Easter Show Woolhandling Champs

April 1, 2018

Easter spirit: Beat the favourite and thank him for helping you win

Central Otago shearer and woolhandler Pagan Rimene has won an historic 175th Royal Easter Show woolhandling title in Auckland in the best of the Easter spirit – praising the World champion she beat for mentoring her to the win.

The 29-year-old daughter of a World champion woolhandler and a record-breaking shearer, and employed in the industry almost half her life, she said it was Motueka-based event favourite and eventual third-placegetter Joel Henare, from Gisborne, who got her into the shape needed to win the three-handler final of five full-wool fleeces each.

The runner-up was Monica Potae, of Milton in South Otago but having travelled from visiting family Coromandel settlement Kennedy Bay.

With just the New Zealand championships in Te Kuiti next Thursday-Saturday to end the season, Karauria said it’s been her best summer as she bounces back from the disappointment early the previous season of just missing out on a place in the New Zealand team for the 2017 World championships, where Henare won both the individual title and the pairs title, with Maryanne Baty, also of Gisborne.

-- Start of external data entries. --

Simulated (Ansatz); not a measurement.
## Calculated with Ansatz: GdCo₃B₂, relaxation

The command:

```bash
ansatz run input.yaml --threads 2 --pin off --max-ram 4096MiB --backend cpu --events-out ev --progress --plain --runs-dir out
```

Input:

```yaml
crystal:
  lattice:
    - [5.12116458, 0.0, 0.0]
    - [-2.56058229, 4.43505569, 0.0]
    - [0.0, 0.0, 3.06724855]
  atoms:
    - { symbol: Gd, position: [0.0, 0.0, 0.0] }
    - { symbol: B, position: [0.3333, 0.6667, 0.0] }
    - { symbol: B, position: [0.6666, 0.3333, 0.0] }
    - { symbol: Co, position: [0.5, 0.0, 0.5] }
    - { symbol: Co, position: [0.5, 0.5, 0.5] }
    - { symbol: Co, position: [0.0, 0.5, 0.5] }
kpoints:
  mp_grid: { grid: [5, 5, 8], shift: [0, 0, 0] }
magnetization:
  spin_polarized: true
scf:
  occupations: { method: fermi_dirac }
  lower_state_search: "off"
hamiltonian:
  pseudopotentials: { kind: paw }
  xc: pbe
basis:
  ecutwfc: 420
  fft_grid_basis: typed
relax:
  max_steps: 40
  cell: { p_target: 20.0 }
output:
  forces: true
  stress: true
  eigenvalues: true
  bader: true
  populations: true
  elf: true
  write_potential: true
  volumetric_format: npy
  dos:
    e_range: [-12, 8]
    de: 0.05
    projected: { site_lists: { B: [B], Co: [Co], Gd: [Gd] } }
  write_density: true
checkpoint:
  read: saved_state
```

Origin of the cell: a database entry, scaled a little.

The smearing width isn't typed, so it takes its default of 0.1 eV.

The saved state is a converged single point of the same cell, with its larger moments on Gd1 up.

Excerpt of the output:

Highlighting the camaraderie amongst competitors in the shearing sports, Karuria said it was “awesome” to win what was thought to have been the first woolhandling event held at the show. “It’s something pretty special,” she said.

“Joel’s been mentoring me on how to prepare better for finals, better ways to do things,” she said. “He’s been really good, pretty much stripping my performances apart, and telling me where I go wrong.”

The result was that while she’d had just one previous win this season, on much-contrasting lambswool at Winton in Southland in January, she’s reached more finals than ever before, and was runner-up to Henare on finewool at the New Zealand Merino championships which started the season in October, in the New Zealand Woolhandler of the Year final at Balclutha last month and on March 3 when Henare claimed his 6th consecutive Golden Shears Open title, and 100th Open-class win.

For Karauria it was the 15th win of an Open-class career which started off with a win in her first Open final at the Canterbury Show in 2006, and was a bigconfidence-booster ahead of the New Zealand championships which end the season and start in Te Kuiti on Wednesday.

She will be aiming to go one better than in her only previous New Zealand championships Open final – runner-up in 2016 to Joel Henare.

Karauria plans to stay in New Zealand until at least the end of next season’s World Championships New Zealand team selection process, unlike recent seasons in which she worked in Australia, and often crossed the Tasman in short stints home to contest the major titles.

Also a Senior-grade competition shearer, she said she keeps phyisically fit by shearing every day, which has alsoi been credited for her recovery from a major back inhury in a work-van crash in 2008. “I prepare mentally in my own time,” she said.

Today’s event attracted 15 entries, who Karauria said were “all out of our comfort zone” in front of a largely tourist audience and using wool tables made from wooden shipping pallets.

Auckland show board member and shearing and woolhadling commentator Phil O’Shaughnessy said beforehand there hadn’t been a lot of sheep to be found in Auckland – “nor wool tables.”

Karauria won $900, Potae $500 and Henare $250, but the winner said: “No one really comes up for the money. It’s the title that counts.”

It was the third day of the show’s annual Northern Shears, shearing dominating the first two days in which Golden Shears winners Rowland Smith, of Hastings, and Tegwyn Bradley, of Woodville, claimed the Open and Senior titles respectively. Daniel Seed, also of Woodville, and Reuben Alabaster, of Taihape, won the Intermediate and Junior shearing finals respectively.

Show vice-president Duncan McNab said the shearing and woolhandling, with thousands of showgoers passing by in the pavilion where the cmpetition and displays were held, remained at “a high level.”

Mr O’Shaughnessy said adding the woolhandling was a success, but decisions remain to be made about ts future on the programme

Result of the Royal Easter Show Woolhandling at Auckland on Sunday, April 1, 2018:

Open final (5 fleeces): Pagan Karauria (Alexandra) 107.418pts, 1; Monica Potae (Milton) 116.67pts, 2; Joel Henare (Gisborne) 131.656pts, 3; Sheree Alabaster (Taihape) 4; Amy Karaka (Te Karaka) 5; Trish Moke Ludlow (Waipawa) 6.